Tennessee went into the game against Alabama knowing it would be relying on teenagers to anchor the right side of the line. So Don Mahoney was pleasantly surprised when freshman guard Jack Jones didn't even wait until they got to the team hotel before peppering his offensive line coach with questions regarding potential game scenarios in his first ever start.
"We land the plane in Alabama and we're heading to the hotel and he's hitting me up with questions about scenarios that he's playing through in the game in his mind, which you want everyone to think that way, but here he is as a true freshman bringing up different scenarios in the game and he's playing the game," Mahoney said. "That's what's allowing him to have the opportunity that he does right now, so he's competitive, he's smart and he's going to continue to get stronger."

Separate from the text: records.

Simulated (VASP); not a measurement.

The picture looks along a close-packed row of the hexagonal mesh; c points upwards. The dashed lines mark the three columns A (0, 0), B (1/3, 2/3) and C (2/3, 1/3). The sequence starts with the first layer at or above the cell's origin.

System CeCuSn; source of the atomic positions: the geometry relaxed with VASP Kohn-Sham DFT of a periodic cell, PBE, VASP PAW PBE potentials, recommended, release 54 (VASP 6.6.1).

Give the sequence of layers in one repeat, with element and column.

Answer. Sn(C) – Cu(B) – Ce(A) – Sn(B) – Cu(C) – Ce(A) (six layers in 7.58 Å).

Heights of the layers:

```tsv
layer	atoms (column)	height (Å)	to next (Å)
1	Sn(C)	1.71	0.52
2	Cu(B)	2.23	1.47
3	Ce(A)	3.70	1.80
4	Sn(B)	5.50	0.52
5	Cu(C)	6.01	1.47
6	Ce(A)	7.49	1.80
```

Jones and his counterpart, freshman tackle Chance Hall, held down the right side of the offensive line in a gritty 19-14 loss to then-No. 8 Alabama. The two young players were thrust into duty against Georgia after injuries to Brett Kendrick and Mack Crowder and have now been handed the reins to the right side of the offensive line. The pair knew they would be starting against the Crimson Tide and had the week to prepare, which made this game much easier on them from both a mental and physical standpoint.
"This was a little bit different approaching the game because they knew they were in the position they were in as far as actually starting a game and playing," Mahoney said. "There were some things that they did well. There were some things that we needed to fix and improve on, but their overall approach is getting better and better. When you play the quality opponents that we do, they're both mature than most freshmen, so they understand and get it that, 'Hey, I thought I was prepared, but I need to prepare even that much more: film study, game plan and all that stuff."
There were some growing pains in the process, including Hall giving up the final sack that dropped Josh Dobbs and forced him to fumble to end the game, but the two played extremely well for true freshmen and have the coaching staff encouraged.
With guard Jashon Robertson back in practice but right tackle Brett Kendrick's status still undetermined for Saturday, the two might have another opportunity to log big minutes against Kentucky.
"I'm very happy with them. They'll just continue to get better," offensive coordinator Mike DeBord said. "They're very mature freshmen. Their approach, all their preparation, everything."
Receivers, not pass catchers
The receiving corps hasn't put up spectacular numbers this season, notching 1,447 yards for an average of 206.7 yards per game — good for No. 10 in the SEC.
But the wide receivers on the team have inserted themselves into the success of the run game by being able to block on the perimeter, something that's helped vault the Vols into becoming the No. 3 rushing offense in the league averaging 209 yards per contest.
"I think it's a great run blocking group of receivers. They take a great amount of pride in it," wide receivers coach Zach Azzanni said. "You can always tell a kid's football character by what they do when they don't have the ball in their hands. The people watching TV and maybe the layman and the fans don't see those guys working across the field to help Jalen Hurd and Alvin Kamara become the guys they're becoming. There's a lot of hard work that goes into that."
Azzanni tells his wide receivers to act like extended offensive linemen during the plays that ask his receivers to block outside the perimeter to both help the run game and open up the passing attack.
"I think that's a great testament to those guys buying in and being a team and wanting to win," Azzanni said. "That's part of playing receiver. We always say we don't want pass catchers. We want wide receivers. You have to be able to do both."
Tennessee's defensive line broke out for its most impressive game of the season against an Alabama offensive front littered with potential NFL talent. The Vols sacked Crimson Tide quarterback Jacob Coker five times, the most the defense has acquired in one game all season.
The D-line hopes to continue this dominant trend Saturday against a Kentucky front that has given up 20 sacks on the year and ranks tied for No. 11 in the SEC in sacks allowed.
The Wildcats are the No. 12 rushing offense in the country, led by Stanley 'Boom' Williams, who has accumulated 551 yards on 13 attempts per game.
"I think it's an attitude, going into another really good environment again on Saturday," defensive line coach Steve Stripling said. "It will be a physical game and we have to stop the run. Their running back is outstanding. He's a lateral runner in that you've got to put edges on the line of scrimmage. You can't create any seams in there with a big, physical O-line, so it's going to be a big challenge."